Tonight ASEAN should celebrate both its achievements and its potential.  It and the generations of leaders in the ASEAN governments and institutions who worked on its formation and operations deserve this.  Then the next morning, it will be time to get back to work, for there is much to be done.

Wednesday, December 9, 2015

With AEC in Sight, an Old ASEAN Project Lingers On

The Nation today reported on a controversial power plant being built to power a potash mine in Thailand.  What’s interesting about the dispute is that it involves an ASEAN project that dates back to the earliest days of ASEAN economic cooperation, just as the ASEAN Economic Community (AEC) is about to be launched formally later this month.

The AEC is just the latest iteration of economic cooperation in Southeast Asia, a process that dates back to the 1967 Bangkok Declaration. However, the scope and vision of economic integration has changed over the years. Originally economic cooperation was driven more by the ASEAN governments, rather than the private sector. As such, the priorities of ASEAN governments focused more on collaboration on economic matters to promote social and political stability, rather than economic competitiveness.  This is reflected in the 1976 Bali Concord I declaration, which called for ASEAN members to provide mutual support in food and energy.

This vision was implemented in the ASEAN Industrial Project (AIP) scheme of 1980.  Under the AIP, each ASEAN member would sponsor an industrial project. The host government and its private sector would take 60% shareholding, with the other member governments taking up the remaining 40%.  The output of each project would receive trade preferences for exports to other ASEAN countries under the ASEAN Preferential Trading Arrangements agreement (APTA), and would have exclusivity within ASEAN.

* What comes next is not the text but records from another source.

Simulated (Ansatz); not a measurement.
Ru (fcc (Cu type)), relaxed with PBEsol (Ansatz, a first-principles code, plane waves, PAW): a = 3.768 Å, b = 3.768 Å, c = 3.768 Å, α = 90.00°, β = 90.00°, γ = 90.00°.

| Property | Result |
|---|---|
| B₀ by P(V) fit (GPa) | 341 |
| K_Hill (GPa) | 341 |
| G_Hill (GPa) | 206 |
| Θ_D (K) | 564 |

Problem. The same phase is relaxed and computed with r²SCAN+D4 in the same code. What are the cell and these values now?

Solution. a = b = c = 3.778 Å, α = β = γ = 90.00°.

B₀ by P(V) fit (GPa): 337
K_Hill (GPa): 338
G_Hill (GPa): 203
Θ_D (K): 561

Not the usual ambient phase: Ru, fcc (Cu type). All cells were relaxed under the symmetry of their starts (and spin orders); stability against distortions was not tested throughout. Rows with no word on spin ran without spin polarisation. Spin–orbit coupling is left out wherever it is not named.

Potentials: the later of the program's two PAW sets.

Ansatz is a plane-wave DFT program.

Given these priorities, it was no surprise that the AIP projects focused on agriculture, e.g., food security: Indonesia (urea), Malaysia (urea) and the Philippines (phosphates). Thailand started in soda ash, then changed its project to potash, which is used in the production of fertilizer. Singapore proposed a diesel engine project, which was somewhat related to agriculture since the engines could be used to power agricultural equipment. 

Unfortunately, the APTA and AIP schemes were not successful. APTA failed because it only provided for relative reductions in import duties, rather than absolute reductions (a 50% reduction of a 100% import duty leaves a significant duty in place) and because it only covered a limited number of products (the most infamous being snow removal equipment, useless in a tropical region).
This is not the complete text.